Author Archive

Hops hops everywhere…

Friday, August 23rd, 2013

The eagle eyed will spot these as some of America’s best hopvarietals, though there is an obvious contender missing from this splendid lineup.  I’ll save you the googling, it’s “Cascade”.

Hops, those luscious vines of alpha and beta acids and sticky resins, are much line grape vines.  We can’t grow what we like, where we like – it’s soil, weather, conditions and husbandry… our hop growers need to learn to grow world class hops (again?), or to quote Stinger from Top Gun

You need to be doing it better, and cleaner than the other guy.

The National Hop Association is waving the flag, I’ve met some great hop farmers, and things are looking good.

But please, don’t just try to plant what’s selling to the hop-heads right now, grown what grows, and grow it well.

But is it art?

Friday, August 23rd, 2013

Giles was keen to know, and the rest of us certainly were interested…

Do we know what’s going on here?

Someone else had spotted it, but kindly remarked

I know, I saw that. I think that was the pressure jet, but pollution will sort it out.

Turns out

He thought he was being helpful by jetting away the debris that  had accumulated.

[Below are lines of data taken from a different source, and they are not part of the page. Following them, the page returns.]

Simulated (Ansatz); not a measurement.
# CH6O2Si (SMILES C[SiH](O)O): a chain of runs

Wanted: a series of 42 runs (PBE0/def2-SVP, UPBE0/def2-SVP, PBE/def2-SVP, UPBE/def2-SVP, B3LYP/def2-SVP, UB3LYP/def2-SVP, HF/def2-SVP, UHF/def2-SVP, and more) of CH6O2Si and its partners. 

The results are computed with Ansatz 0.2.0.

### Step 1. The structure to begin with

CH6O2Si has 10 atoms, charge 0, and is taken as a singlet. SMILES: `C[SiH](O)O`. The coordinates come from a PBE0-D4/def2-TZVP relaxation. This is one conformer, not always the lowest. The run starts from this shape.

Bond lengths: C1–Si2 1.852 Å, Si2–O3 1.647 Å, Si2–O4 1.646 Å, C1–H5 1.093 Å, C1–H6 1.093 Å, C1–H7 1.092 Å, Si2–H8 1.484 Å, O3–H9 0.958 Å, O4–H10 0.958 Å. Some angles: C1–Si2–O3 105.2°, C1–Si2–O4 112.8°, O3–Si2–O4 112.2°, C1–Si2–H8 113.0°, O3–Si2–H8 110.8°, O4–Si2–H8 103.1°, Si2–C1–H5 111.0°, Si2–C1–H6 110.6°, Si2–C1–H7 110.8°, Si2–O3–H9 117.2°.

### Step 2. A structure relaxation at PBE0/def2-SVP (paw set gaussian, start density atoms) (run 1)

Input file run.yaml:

All is well now, but we still wonder…

But is it art?

Something’s brewing (this May bank holiday…)

Wednesday, April 10th, 2013

History of brewing is intertwined with the culture and architectural past of the United Kingdom.   It was back in the 1550’s when be magistrates began to control brewing, but not until the 18th century until London saw some of the first industrial breweries to serve the mass market.  Some of those power houses of increasing automation and labour saving techniques produced some wonderful buildings which still exist around the national and London landscape – the lovely Hole’s Castle Brewery (now offices) in philosopher-in-cheif’s own Newark, or the wonderful and equally grade II Truman’s Black Eagle Brewery in Brick Lane, Spitalfields.

Technology has been the boom industry for the past 30 years, with great big monolithic datacentres peppering the docklands and other cities around the world.  Strangely akin to the growth at the heart of the English brewing industry in Burton upon Trent, where their output and employment trebled every 10 years between 1850 and 1880.  What lies within the aforementioned Trueman’s site now is in fact a datacentre of a company called Interxion.  Maybe we can find some good datacentre sites to turn into breweries in a few hundred years time… let’s not get going on “built to last”.  Keep with me, I’ll get to the point…

So in London, only two of the original 18th century breweries from yesteryear still produce beer – Fuller’s Griffin Brewery in Chiswick (anyone driving out of London via the M4 can’t fail to spot that one!), or Stag Brewery over in Richmond.  They’re both fine sites, but they’re not the only brewers in town…

The London Brewers Alliance, a relatively recent loose association of anyone commercially brewing in London, counts 44 brewers in town.  They’re in their Chiswick palaces, hiding under railway arches (ah ha, the photo finally makes some sense!), or in converted timber yards.  No space is seemingly inappropriate to brew in, but we are entering a period of craft, small batch, and authenticity in what we as consumers want to spend our money on.   What’s more, and here’s the point of the three hundred or so words you are reading… they’re showing us what London can do, all in one place – a railway arch in Hackney, this May bank holiday (3-5th) http://londonsbrewing.co.uk.

Thanks to English Heritage for some pointers on history [1]!